Light sweet crude oil for August settlement opened today at $95.08 a barrel recording the intraday high at $95.41 a barrel and a low of $94.64 a barrel and is currently trading around $94.93 a barrel.

On the other hand, the dollar kept its downward trend especially with the optimism spread across markets after the Greek parliament passed the austerity plan, which was the first step towards receiving the bailout which is vital for Greece. Investors are targeting higher yielding assets, where the USDIX index opened at 74.61 recording the highest at 74.67 and the lowest at 74.25 and is currently trading around 74.37 supporting the case for crude to continue building on the gains today.

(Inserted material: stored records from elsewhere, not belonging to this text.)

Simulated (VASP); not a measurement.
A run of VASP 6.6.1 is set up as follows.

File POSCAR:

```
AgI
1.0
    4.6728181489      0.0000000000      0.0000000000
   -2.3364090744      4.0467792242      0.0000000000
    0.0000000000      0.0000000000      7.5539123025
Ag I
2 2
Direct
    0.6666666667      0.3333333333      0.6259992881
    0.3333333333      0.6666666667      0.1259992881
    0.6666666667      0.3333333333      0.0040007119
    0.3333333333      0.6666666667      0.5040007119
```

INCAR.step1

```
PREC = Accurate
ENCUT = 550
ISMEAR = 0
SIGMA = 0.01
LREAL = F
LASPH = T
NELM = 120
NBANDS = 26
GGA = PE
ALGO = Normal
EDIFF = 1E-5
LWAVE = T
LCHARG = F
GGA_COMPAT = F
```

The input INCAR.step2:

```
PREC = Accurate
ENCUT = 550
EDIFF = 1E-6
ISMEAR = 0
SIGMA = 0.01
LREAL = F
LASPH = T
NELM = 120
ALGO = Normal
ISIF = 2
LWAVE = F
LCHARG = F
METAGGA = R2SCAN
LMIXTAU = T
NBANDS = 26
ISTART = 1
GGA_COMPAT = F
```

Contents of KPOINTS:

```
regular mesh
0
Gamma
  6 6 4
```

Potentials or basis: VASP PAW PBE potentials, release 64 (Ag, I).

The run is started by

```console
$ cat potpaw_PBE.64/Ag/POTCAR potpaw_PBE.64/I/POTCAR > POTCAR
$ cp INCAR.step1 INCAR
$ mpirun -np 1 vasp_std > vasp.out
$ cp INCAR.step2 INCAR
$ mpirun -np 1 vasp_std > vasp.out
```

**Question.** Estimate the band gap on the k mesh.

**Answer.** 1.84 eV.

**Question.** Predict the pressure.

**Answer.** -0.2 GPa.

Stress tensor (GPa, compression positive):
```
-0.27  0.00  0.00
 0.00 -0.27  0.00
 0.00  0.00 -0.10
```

The EIA report yesterday showed that US crude oil inventories decreased by 4.4 million barrels from the previous week, at 359.5 million barrels which are still above the upper limit of the average range for this time of year.

Further inventory data today will be regarding natural gas stockpiles. The EIA report for the natural gas storage change will be announced later today and is expected to report an increase by 80 billion cubic feet. The rise in stockpiles are already pressuring gas futures lower since morning which is trading around $4.29 down from opening of $4.31.

As for Greece, the majority of the Greek Parliament voted to pass of the five-year austerity plan that was needed for Greece in order to receive the fifth tranche of last year's 110-billion-euro aid package, which is supposed to be followed by a second bailout.

The focus today is on the second vote on the bill that sees the change in laws and implementation of the five year austerity measures, as a successful vote will probably lead to the fifth installment as soon as next week when the European finance ministers meet in Brussels on the third on July. 

We expect crude oil prices to extend the gains given the optimism that continues to dominate the markets as well as investors who will continue to target higher yielding assets including crude oil. The softer dollar is also further support for crude and likely to help in extending the gains for black gold.